Writing Coach Insights: Turning Frustration Into Good Writing


The things that bother us, our pet peeves and everyday annoyances, provide important information about who we really are and what we really want. It is not a sign of immaturity or shallowness that some habit of a spouse or friend or pet or enemy or parent or cashier or co-worker or whoever, really gets on our nerves.

This is how characters are built. Their habits, maybe especially the odd and even annoying ones, can provide insight into who they are on a deeper level.

In the same way, the things that bother us as individuals in daily life indicate something deeper about us. Getting a little pissed off isn’t a bad thing. Still, you don’t want to stay in that place of annoyance or anger for very long because these aren’t pleasant feelings. You aren’t supposed to live there. The best thing to do is to ask yourself why someone’s habit or a certain situation is particularly bothersome. For example, perhaps your children’s continual inability to hear you when you speak (you know, every time you say anything, their first response is, “What?”) reflects a deeper problem with communication that needs to be addressed. Maybe the continual mess in your kitchen that drives you nuts indicates a need to delineate your boundaries better in your life in general–to more clearly define interpersonal relationships, spaces in your home, schedules.

Once you identify the cause of the annoyance, you can do something about it and move forward from a place of being annoyed to a place of relief.

So, “annoyed” can be an interesting emotion to explore in writing. It is not a reflection of shallowness or immaturity, but perhaps an indication of significant needs and motivations.

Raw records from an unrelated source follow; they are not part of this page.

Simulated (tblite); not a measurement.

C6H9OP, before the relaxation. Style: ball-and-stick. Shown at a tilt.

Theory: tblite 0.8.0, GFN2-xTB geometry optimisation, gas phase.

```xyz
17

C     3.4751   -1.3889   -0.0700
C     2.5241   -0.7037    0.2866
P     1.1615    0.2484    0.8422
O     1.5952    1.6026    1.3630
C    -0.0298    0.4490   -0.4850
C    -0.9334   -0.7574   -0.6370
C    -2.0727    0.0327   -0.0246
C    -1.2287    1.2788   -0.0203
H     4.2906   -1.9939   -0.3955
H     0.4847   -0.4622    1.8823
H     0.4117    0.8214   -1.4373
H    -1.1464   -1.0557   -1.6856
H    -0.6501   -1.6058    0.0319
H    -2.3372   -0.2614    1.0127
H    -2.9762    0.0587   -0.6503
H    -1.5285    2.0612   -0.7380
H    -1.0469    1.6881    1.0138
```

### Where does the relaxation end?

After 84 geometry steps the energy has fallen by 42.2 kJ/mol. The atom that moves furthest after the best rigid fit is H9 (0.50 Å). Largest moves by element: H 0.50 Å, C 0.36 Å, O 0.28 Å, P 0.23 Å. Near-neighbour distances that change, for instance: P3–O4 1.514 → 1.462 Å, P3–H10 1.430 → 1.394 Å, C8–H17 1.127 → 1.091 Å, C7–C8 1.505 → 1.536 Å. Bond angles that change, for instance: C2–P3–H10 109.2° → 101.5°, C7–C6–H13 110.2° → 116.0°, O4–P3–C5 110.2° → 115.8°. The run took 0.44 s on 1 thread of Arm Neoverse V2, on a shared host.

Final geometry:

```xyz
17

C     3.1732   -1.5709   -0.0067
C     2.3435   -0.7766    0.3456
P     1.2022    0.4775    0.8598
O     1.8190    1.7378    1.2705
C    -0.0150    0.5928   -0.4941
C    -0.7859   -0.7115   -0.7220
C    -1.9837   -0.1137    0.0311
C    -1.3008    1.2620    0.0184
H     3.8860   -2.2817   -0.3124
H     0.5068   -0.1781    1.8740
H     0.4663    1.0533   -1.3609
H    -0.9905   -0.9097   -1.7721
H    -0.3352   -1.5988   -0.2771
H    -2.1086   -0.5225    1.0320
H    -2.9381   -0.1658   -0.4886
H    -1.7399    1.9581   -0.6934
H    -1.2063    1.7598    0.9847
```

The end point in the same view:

My advice is to notice what bothers you and do something about it. And notice what bothers your characters. Do they do something about it, or do they simply stay annoyed and put up with the bothersome situation? How does each option influence the story’s plot and the character’s responses to conflict? How long can your character stay in the “putting up with” mode before something gives? What is the “straw that breaks the camel’s back” that makes the character no longer able to quietly bear an infuriating situation? Once he or she reaches the point of no return, what happens next?